K-means Clustering

Introduction

In this lesson, we'll learn about the most popular and widely-used clustering algorithm, K-means clustering.

Objectives

You will be able to:

Compare the different approaches to clustering networks
Explain the steps behind the K-means clustering algorithm
Perform k-means clustering in scikit-learn
Explain how clusters are evaluated
Define an "elbow plot" and how to interpret it

Clustering

Clustering techniques are among the most popular unsupervised machine learning algorithms. The main idea behind clustering is that you want to group objects into similar classes, in a way that:

intra-class similarity is high (similarity amongst members of the same group is high)
inter-class similarity is low (similarity of different groups is low)

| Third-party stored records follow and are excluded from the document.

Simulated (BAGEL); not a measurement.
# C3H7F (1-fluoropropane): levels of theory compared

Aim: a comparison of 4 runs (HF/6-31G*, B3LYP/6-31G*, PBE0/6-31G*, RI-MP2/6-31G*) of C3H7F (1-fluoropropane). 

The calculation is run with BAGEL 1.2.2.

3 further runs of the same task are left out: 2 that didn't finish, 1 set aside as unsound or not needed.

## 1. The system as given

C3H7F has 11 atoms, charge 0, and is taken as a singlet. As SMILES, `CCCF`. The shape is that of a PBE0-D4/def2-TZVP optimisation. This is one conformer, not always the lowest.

What does similarity mean? You should be thinking of it in terms of distance, just like we did with the k-nearest-neighbors algorithm. The closer two points are, the more similar they are. It is useful to make a distinction between hierarchical and nonhierarchical clustering algorithms:

In cluster analysis, an agglomerative hierarchical algorithm starts with n clusters (where n is the number of observations, so each observation is a cluster), then combines the two most similar clusters, combines the next two most similar clusters, and so on. A divisive hierarchical algorithm does the exact opposite, going from 1 to n clusters.
A nonhierarchical algorithm chooses k initial clusters and reassigns observations until no improvement can be obtained. How initial clusters and reassignments are done depends on the specific type of algorithm.

An essential understanding when using clustering methods is that you are basically trying to group data points together without knowing what the actual cluster/classes are. This is also the main distinction between clustering and classification (which is a supervised learning method). This is why technically, you also don't know how many clusters you're looking for.

Non-Hierarchical Clustering With K-Means Clustering

K-means clustering is the most well-known clustering technique, and it belongs to the class of non-hierarchical clustering methods. When performing k-means clustering, you're essentially trying to find $k$ cluster centers as the mean of the data points that belong to these clusters. One challenging aspect of k-means is that the number k needs to be decided upon before you start running the algorithm.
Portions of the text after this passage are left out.